Home | About | Sematext search-lucene.com search-hadoop.com
 Search Hadoop and all its subprojects:

Switch to Threaded View
Sqoop, mail # user - Using Sqoop to merge/union databases


Copy link to this message
-
Re: Using Sqoop to merge/union databases
Kathleen Ting 2013-08-05, 19:09
Hi Shengjie, in addition to what Abe mentioned, sounds like you have a
perfect use-case for incremental mode lastmodified.

Internally, the lastmodified import consists of two standalone
MapReduce jobs. The first job will import the delta of changed data
similarly to the way normal import does. This import job will save
data in a temporary directory on HDFS. The second job will take both
the old and new data and will merge them together into the final
output, preserving only the last updated value for each row.

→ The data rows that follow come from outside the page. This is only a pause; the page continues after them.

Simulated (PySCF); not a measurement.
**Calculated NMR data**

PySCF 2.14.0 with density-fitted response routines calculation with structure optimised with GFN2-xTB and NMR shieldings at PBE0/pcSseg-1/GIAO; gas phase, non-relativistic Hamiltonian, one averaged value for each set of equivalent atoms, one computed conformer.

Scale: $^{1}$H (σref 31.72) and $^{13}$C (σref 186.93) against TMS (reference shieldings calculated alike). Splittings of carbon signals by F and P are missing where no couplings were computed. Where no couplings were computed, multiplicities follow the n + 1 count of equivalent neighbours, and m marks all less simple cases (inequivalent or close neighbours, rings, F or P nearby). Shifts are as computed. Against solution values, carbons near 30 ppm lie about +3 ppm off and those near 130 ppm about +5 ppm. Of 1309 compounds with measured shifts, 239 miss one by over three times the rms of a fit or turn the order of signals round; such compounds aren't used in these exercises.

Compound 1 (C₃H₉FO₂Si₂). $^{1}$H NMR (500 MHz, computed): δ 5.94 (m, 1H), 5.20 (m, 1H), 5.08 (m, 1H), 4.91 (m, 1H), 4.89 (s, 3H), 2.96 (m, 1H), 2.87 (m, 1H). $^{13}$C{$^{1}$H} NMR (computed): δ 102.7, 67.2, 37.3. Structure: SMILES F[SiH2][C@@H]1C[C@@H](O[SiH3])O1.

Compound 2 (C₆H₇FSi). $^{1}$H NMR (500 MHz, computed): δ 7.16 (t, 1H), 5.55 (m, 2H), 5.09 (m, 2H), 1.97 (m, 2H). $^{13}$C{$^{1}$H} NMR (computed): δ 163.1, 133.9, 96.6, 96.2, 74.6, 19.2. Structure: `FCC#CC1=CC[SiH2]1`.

Here's a sample command [1]:
sqoop import \
  --connect jdbc:mysql://mysql.example.com/sqoop \
  --username sqoop \
  --password sqoop \
  --table visits \
  --incremental lastmodified \
  --check-column last_update_date \
  --last-value "2013-05-22 01:01:01"

[1] http://shop.oreilly.com/product/0636920029519.do

Hope this helps,
Kathleen

On Mon, Aug 5, 2013 at 8:40 AM, Abraham Elmahrek <[EMAIL PROTECTED]> wrote:
> Hey There,
>
> Sqoop is capable of performing incremental updates
> (http://sqoop.apache.org/docs/1.4.4/SqoopUserGuide.html#_incremental_imports).
> You can also import into HBase
> (http://sqoop.apache.org/docs/1.4.4/SqoopUserGuide.html#_importing_data_into_hbase).
>
> Sqoop should be able to update a single table for all three databases, but
> you'll need to make sure that the row keys sqoop generates don't overlap.
> Also, you'll likely have to manage '--last-value'
>
> I highly recommend testing such a setup first and reporting back with your
> findings!
>
> -Abe
>
>
> On Sat, Aug 3, 2013 at 2:14 PM, shengjie min <[EMAIL PROTECTED]> wrote:
>>
>> Hi All,
>>
>> I've asked this question in HBase mailing list, people suggested me better
>> off ask it here :) so here I am. I am new to sqoop and having a use case
>> where there is a few applications running in house independently, Let's say
>> applications A, B, C. Each has its own DB associated. I wanna create a
>> aggregated view on all the databases so that I don't have to jump into
>> different dbs to find the info I need. Simply example will be all three
>> applications have a table called "users", they are v similar, I wanna union
>> the "users" table.
>>
>> I've had a look at sqoop, looks like it allows me to move data from
>> database A,B,C to a single/centralised place - e.g. HBase?
>>
>> The solution I am looking for ideally need to do the followings:
>>
>> 1. the centralised storage keeps updated reasonably quick as the original
>> db (A, B, C) gets updated. By all means, I am not looking for one time bulk
>> import, I wanna have incremental updates after the initial import.
>> 2. As long as I provide a schema mapping, Can A,B,C be imported to a
>> single place, e.g. single HBase table.
>>
>> now, my question is:
>>
>> Is Sqoop a suitable tool for this? I was originally considering to use
>> mangodb and write the periodic/parallel import piece myself. But for now, I
>> am leaning towards sqoop more since in house we have hadoop running already.
>> Any advices are highly appreciated!
>>
>> Thanks,
>> Shengjie
>
>